PYDQC: EDA done in one command
Exploratory data analysis (EDA) is the most important step when it comes to working with moderate to large amounts of data. You need to look at the data and understand its features before you can even think about what to do with given data and how to extract information. The most common EDA steps involve taking summary statistics of columns, removing null values, plotting graphs to check for outliers and understand the range of data, and deciding whether to remove outliers or replace them. These are the conscious first steps most data analysts/ scientists take when presented with data.

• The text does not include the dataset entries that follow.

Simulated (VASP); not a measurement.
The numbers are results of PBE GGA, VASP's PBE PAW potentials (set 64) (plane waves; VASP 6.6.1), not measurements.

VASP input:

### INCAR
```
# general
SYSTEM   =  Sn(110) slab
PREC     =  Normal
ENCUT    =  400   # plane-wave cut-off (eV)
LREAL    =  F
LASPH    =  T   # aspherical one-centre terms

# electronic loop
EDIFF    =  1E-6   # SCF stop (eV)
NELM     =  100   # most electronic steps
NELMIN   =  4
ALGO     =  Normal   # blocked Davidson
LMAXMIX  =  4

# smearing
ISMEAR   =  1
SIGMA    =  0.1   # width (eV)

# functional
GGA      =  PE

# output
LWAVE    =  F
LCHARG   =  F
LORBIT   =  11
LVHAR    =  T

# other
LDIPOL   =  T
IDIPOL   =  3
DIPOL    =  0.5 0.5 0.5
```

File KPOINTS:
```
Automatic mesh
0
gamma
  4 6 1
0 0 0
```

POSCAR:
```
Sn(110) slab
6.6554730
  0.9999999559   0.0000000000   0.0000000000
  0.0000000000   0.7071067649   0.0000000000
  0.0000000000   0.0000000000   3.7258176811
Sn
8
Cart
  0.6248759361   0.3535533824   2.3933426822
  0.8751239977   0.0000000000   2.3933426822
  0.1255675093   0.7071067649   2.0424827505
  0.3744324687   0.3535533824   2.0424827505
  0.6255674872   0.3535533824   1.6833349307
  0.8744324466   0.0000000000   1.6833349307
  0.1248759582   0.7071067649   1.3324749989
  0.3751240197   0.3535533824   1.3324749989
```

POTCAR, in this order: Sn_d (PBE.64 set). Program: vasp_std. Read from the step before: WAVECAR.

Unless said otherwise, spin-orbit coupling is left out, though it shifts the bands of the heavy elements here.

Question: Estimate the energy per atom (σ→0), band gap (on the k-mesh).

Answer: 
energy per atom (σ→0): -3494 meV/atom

This is where pydqc comes in, an open-source tool that automates this process by performing data quality checks and presenting the user with an Excel spreadsheet of the analysis for easier understanding. It generates multiple reports that the user can use to understand the type of data, the correlations between any two data points, the range of values within a given column, and many more things. Essentially, this tool does the EDA on your behalf and more and presents the information in a way that is easy to understand. Here is a flowchart of its application on a sample data frame:
The package can identify 4 main types of data :
- Key -> Does not mean anything, but it is a foreign key for other data frames.
- String -> Generally used for categorical data.
- Date
- Numeric -> Generally used for regression-based analysis
It gives a whole range of information about each of these columns:
- Key and String — It gives sample value, unique values, null values, and top 10 values.
- Date — It gives sample values, null values, unique values, minimum and maximum dates, median values, and graph distribution.
- Numeric — It gives sample value, range, unique values, mean, median, and the graph distribution.
To normally get this information from a python data frame, we need to input at least 20 different commands, but with pydqc, you can simplify your entire EDA into one command.
For our use case, movie streaming scenario, pydqc has proved to be very useful for EDA. Pydqyc not only simplified the process of EDA to just a single line of code, but it also gave useful insights into the different attributes of the streaming data.
We tried two commands — infer_schema and data_summary on the pre-processed movie streaming data which was ready for EDA. The output of each of these commands can be seen below -
infer_schema
data_summary (Summary Tab)
data_summary (Rating)
data_summary (Movie)
Thus, by just looking at the information generated by the command, we can infer the total number of movies, total users, and if the data is collected in a different way, we can even gauge the average time spent per user watching a certain movie. All this information is very useful when it comes to building a predictive model, and presenting this information in such an easy to understand way will definitely make the process of deciding the next steps to build a model way easier.
Additionally, this package also has 2 other features, data_compare and data_consist.
Data_compare performs statistical analysis on columns in 2 different tables that can be joined by a common key. This can be very useful when we are differentiating between the test set and the training set. We can visualize the attributes of both these sets by just running a single command, using which we can then analyze the efficiency of the splitting. This will help in overfitting or underfitting the data, and ensure that data is evenly distributed across both sets.
Data_consist, though can be misleading, compares the consistency of data in 2 different tables. i.e. it checks if 2 tables are similar to their data points. This can be very useful if 2 tables need to contain the same data, but are from different sources. For example, movie streaming data from Netflix and Hulu. If we want to perform the same ML analysis, we need to ensure that the final table is consistent for both these sources. Using this tool, we can quickly spot any mistakes in our data gathering, and rectify them immediately.
We can use both of these commands in the future to detect data irregularities between the training set and the production set or the test set. This can be helpful to determine data drift or changes in the data that was unanticipated and which might produce undesired results by the model.